Sunday, January 17, 2010

NYT set to further reduce its relevance

NYT to begin charging for online subscriptions

One commenter to this story wrote:

"The NY Times is an incredible newspaper."

I certainly agree with that statement, though not in the way he meant it. Their credibility certainly isn't what it used to be. Leftists love them. Most other people either distrust or ignore them, and for good reason. The Times is the poster-child for the leftist corruption of what some call the Mainstream Media. That isn't to say that every article is leftist propaganda, but enough articles are that the paper as a whole is made suspect. In addition to the articles that attempt to persuade rather than inform (and I don't mean op-ed either), there is the perpetual question of what they're NOT telling you. If the Times is unable spin a story to their liking, they simply ignore it.

Growing distrust has lead to reduced readership. They try to blame this on the internet, but that argument falls apart when one looks at other papers whose circulation is either stable or growing. There are only so many leftists to sell papers to, and the Times already has that market saturated. The farther out in left field they go, the fewer people are going to buy their paper.
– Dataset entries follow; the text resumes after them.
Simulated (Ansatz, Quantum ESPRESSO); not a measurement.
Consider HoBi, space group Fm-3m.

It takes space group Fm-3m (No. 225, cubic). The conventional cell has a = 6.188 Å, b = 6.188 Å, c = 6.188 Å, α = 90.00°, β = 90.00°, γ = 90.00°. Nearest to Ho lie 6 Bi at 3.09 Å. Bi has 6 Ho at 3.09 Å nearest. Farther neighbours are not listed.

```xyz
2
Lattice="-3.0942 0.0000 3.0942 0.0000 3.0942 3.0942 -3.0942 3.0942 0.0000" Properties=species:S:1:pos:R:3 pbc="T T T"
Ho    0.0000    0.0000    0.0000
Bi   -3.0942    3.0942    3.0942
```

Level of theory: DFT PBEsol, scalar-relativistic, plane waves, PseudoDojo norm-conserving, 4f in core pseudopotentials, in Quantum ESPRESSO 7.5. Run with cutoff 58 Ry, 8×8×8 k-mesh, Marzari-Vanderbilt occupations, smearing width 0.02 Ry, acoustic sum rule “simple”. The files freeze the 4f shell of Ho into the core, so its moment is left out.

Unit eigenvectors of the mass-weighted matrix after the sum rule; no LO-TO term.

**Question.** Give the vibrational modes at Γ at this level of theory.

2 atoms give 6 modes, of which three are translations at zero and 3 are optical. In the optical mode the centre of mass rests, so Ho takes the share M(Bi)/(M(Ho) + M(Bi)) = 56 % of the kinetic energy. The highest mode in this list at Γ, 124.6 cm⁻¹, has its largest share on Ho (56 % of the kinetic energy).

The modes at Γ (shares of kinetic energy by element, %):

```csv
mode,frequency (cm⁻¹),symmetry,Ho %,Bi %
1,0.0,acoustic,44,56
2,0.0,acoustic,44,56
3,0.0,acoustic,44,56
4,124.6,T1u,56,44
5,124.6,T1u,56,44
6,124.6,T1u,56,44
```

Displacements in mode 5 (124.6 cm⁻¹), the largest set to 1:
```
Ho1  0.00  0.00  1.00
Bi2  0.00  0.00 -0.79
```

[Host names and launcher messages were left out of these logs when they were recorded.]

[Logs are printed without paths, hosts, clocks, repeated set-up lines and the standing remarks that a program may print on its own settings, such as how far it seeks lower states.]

If they adopt a model that restricts open access to their content, bloggers will simply go elsewhere. This may be the point. Right now the Times is regularly called to task by citizen journalists for its lack of honesty. Not only does that criticism sting, but it further damages their brand, which over the long run determines the paper's continued relevance. By limiting access, they limit criticism. The problem is that when you limit criticism by hiding from your critics, you cease to be relevant to anyone who isn't a fanboy.

One might argue that the paper should seek to improve its quality by hiring those with a commitment to honesty and objectivity. The problem is that such people don't go to journalism school. At the very least they don't graduate from it. You can't hire people who don't exist. The Times would have to begin hiring people from other backgrounds, and that would provoke the ire of the Journalism school grads who won't appreciate having their educational credentials devalued like that.

Saturday, January 9, 2010

The Road

The Road

I appreciated this movie, but the kid was annoying.

You would think that having been born into a world of decay and cannibalism, he wouldn't whine so much. You would also think that he would know when to be absolutely silent, like when a clan of cannibals is lurking downstairs. His "poppa! poppa!" routine made me want to reach through the screen and smack him.

His behavior would have made sense had he been a suburban rugrat uprooted from his world of peace and security and dropped into a post-apocalyptic hell. But he was BORN into this world, which made his behavior seem false and out of place. I hate stories that portray children as helpless by virtue of their youth alone. I dare say that a kid born into a world such as that one, who had managed to survive to the age of ten, would give most green berets a run for their money.

Viggo Mortensen's character as the wary and grimly determined father working to protect his son alive made a lot more sense to me.

Thursday, January 7, 2010

Racism rears its ugly head again

Chicago Police scrap entrance exam

This is ridiculous racist nonsense. Hiring and promotion policies should be color-blind. Anyone and everyone should have the same opportunity. If "minorities" aren't pursuing a career in law enforcement, then how does compromising the integrity of the recruitment process make the job more attractive to them? If someone came along and told me that they'd lowered the standards of admission to a school or job so that I would qualify, I'd be angry and insulted. Yet time and time again I see this condescending crap being pushed by racists. Do they really expect a self-respecting "minority" to respond favourably to this? Why would anyone want to work someplace where their competence would always be in question because people with their shade of skin are not held to the same standard as everyone else?

Giving someone a job based on the color of their skin is a violation of the civil rights act of 1964. You would think that law enforcement agencies would be especially careful to actually follow the law.

Race is a social construct. There is no relationship between color and competence. Those who pretend otherwise are racists.